I would imagine that the optimal solution would require only one set of wirebufs that would be re-used for every Synth, and in case of parallelized graph execution you would just need one set per thread/executor (not one per Synth). It’s been a while since I’ve looked at the architecture of supernova, maybe it doesn’t follow this - but in any case it should be at least theoretically the best option.

In my (very anecdotal) experience, supernova can be lower overhead for high UGen count synths (meaning: lots of SinOsc’s for e.g. additive). I haven’t tested for lots of independent synths though. I can’t imagine this would be significantly different for non-threaded /no-ParGroup cases - Tim is a performance nerd and would never have released that :slight_smile: - but I could easily see a case where the cost of doing queue operations could overtake the cost of a trivial single SinOsc synth, in which case the performance would be noticably worse.

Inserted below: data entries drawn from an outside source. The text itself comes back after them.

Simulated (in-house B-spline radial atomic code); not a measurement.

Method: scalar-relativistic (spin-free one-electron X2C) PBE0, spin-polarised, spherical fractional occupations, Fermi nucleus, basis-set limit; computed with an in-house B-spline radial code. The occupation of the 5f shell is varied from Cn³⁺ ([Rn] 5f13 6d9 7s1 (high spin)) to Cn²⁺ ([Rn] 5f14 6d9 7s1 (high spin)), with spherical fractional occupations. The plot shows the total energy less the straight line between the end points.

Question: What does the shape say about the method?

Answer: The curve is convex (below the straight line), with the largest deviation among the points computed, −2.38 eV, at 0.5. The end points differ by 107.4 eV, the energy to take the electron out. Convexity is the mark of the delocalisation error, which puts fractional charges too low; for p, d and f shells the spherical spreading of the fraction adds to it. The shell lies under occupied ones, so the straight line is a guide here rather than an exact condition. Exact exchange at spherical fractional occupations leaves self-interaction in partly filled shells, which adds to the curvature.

That’s correct. I phrased that sentence very poorly. What I meant was:

One possible solution could be having dedicated wire buffers for each toplevel Node within a ParGroup, but child nodes would reuse the wire buffers of their parent. This would guarantee that wire buffers are isolated, while avoiding the overhead of always having separate wire buffers for each and every Synth. However, this would require to fix up all Units in a Graph when it (or one of its parents) is moved between Groups.

I would imagine that the optimal solution would require only one set of wirebufs that would be re-used for every Synth, and in case of parallelized graph execution you would just need one set per thread/executor (not one per Synth)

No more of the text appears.